Vehicles cross the centre line on to the wrong side of the road near the Roaring Meg yesterday. Nine motorists were given fines or written or verbal warnings during a police operation which photographed vehicles in the Kawarau Gorge yesterday. PHOTOS: SUPPLIED
Some "shocking" driving in the Kawarau Gorge has prompted a plea from Central Otago police for motorists to follow basic driving rules and stay on the correct side of the road.

Nine motorists were given fines or written or verbal warnings for driving on the wrong side of the road during a police operation near the Roaring Meg yesterday morning, Cromwell police Senior Constable Graeme Buttar said.

Snr Const Buttar said driver behaviour was "better than we were expecting", probably because motorists were driving slowly and to the conditions because of ice and grit on the roads.

However, there was "still some shocking driving" seen, he said.

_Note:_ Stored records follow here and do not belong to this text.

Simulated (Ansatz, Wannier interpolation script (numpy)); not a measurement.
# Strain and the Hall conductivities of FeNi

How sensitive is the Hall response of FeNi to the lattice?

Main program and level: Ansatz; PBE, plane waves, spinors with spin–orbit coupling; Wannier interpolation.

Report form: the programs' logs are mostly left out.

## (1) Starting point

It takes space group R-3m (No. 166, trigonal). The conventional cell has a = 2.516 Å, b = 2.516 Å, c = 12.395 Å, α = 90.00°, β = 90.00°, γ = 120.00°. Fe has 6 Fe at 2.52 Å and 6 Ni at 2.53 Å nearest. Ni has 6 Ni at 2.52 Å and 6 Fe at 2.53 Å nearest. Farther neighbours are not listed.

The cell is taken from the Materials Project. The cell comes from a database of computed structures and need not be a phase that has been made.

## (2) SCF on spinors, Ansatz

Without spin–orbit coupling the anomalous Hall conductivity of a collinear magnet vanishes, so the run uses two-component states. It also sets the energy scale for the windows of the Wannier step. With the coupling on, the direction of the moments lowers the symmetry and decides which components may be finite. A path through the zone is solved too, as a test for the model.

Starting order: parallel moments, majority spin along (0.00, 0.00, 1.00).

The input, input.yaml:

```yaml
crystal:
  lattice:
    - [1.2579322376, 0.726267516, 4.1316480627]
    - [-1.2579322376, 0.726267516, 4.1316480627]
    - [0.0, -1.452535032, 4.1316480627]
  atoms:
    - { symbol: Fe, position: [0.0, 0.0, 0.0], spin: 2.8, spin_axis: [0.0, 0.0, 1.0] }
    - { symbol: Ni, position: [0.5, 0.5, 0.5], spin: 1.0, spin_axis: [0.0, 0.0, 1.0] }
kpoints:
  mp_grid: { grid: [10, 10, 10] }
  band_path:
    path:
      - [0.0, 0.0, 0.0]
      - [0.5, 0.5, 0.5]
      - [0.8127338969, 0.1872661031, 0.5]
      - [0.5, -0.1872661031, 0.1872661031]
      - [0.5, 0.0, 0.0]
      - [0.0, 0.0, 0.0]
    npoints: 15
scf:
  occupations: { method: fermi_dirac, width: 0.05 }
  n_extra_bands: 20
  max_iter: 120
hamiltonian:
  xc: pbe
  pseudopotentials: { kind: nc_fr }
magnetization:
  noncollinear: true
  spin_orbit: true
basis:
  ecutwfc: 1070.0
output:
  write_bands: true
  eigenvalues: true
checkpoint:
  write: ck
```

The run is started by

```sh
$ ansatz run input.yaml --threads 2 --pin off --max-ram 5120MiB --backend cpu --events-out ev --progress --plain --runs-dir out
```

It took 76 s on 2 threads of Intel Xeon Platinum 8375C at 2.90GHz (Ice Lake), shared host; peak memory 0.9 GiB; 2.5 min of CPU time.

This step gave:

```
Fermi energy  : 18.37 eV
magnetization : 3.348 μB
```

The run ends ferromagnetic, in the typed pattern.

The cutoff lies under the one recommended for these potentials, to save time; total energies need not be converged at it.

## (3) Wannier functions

The operation was conducted between 9.30am and noon, timed for the day after the opening weekend of the Queenstown Winter Festival, Snr Const Buttar said.

About 800 vehicles were photographed by an officer stationed 2.5km on the Queenstown side of the Roaring Meg, and two officers at the Roaring Meg and one in Gibbston then stopped any offending vehicles.

Snr Const Buttar said police used to do regular operations photographing drivers in that particular section of the gorge, but had not done so for about four years.

Police planned to conduct similar operations, including one in the same location in the middle of the ski season.

He urged drivers not to be complacent and think it was safe to cross the centre line on bends when they believed the road ahead was clear. He said he had attended a dozen crashes in the last 21 years on the corner police photographed, and seen a near head-on crash there.

"Often it's people that push through that 55kmh corner and enter it too quick and think they have to cut the corner. But it's not a racetrack. It's about changing driver behaviour. We're educating people one at a time."

All the motorists who received fines or warnings yesterday were New Zealanders, Snr Const Buttar said.

Comments

It's good to see that the police are finally getting back on the road with operations such as these. The best way to change driver behavior is pulling them over and handing them a tongue lashing or ticket. A ticket received weeks afterward doesn't work quite the same.

I also appreciate that the police provided a breakdown of the nationality of licence holders. Please keep this up.

How's the visability ahead? If clear for a couple of hundred metres then what's the issue?

Clearly it's not too good because that's a double yellow line the drivers are crossing to get to the other side of the road. The lines are hard to see in the picture of the truck but they are still visible.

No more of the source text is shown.